Saturday, February 11, 2012

H.G. Wells


The War of the Worlds - H.G. Wells

“The intellectual side of man already admits that life is an incessant struggle for existence.” (Pg 2)

“Perhaps I am a man of exceptional moods. I do not know how far my experience is common. At times I suffer from the strangest sense of detachment from myself and the world about me; I seem to watch it all from the outside, from somewhere inconceivably remote, out of time, out of space, out of the stress and tragedy of it all.” (Pg 22)

“It’s no kindness to the right sort of wife to make her a widow.” (Pg 42)

“What good is religion if it collapses under calamity?” (Pg 54)

“Without the body the brain would, of course, become a mere selfish intelligence, without any of the emotional substratum of the human being.” (Pg 102)

“Aren’t you satisfied it is up with humanity? I am. We’re down; we’re beat.” (Pg 122)

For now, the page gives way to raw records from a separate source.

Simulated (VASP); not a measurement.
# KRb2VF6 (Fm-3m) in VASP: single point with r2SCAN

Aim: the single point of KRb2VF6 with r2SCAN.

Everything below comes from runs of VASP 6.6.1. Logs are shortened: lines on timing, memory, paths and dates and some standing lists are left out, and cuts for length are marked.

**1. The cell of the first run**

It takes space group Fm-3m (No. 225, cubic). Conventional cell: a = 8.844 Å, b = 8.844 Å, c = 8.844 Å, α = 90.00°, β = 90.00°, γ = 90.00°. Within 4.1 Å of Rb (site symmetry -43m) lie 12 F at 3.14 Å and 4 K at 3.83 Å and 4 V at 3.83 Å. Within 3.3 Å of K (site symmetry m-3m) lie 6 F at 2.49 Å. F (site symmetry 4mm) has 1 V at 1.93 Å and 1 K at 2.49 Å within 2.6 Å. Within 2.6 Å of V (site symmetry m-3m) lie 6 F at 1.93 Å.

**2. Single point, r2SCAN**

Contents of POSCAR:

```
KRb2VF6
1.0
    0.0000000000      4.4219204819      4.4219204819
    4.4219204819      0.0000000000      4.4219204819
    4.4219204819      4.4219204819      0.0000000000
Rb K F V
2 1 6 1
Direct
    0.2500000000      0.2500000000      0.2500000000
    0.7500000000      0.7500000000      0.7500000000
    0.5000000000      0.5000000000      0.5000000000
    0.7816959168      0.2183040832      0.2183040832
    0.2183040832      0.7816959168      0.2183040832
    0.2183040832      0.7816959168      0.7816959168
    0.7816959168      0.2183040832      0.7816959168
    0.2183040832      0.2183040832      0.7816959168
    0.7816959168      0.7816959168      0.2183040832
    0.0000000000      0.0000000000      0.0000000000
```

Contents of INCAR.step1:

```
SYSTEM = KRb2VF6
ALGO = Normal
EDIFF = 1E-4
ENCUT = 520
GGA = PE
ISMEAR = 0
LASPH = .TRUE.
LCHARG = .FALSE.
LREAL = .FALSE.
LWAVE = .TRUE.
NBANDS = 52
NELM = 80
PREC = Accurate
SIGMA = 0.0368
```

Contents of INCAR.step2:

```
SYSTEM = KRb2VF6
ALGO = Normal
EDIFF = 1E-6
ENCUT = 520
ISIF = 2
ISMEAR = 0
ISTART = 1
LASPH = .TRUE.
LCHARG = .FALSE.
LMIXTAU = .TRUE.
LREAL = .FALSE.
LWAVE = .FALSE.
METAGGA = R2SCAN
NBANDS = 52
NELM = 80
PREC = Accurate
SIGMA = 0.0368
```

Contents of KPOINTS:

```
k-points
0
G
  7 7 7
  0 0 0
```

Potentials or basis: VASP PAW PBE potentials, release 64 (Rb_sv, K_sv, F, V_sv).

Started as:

“It’s the man that keeps on thinking comes through.” (Pg 123)

“Now whenever things are so that a lot of people feel they ought to be doing something, the weak, and those who go weak with a lot of complicated thinking, always make for a sort of do-nothing religion, very pious and superior, and submit to persecution and the will of the Lord.” (Pg 126)

“For neither do men live nor die in vain.” (Pg 136)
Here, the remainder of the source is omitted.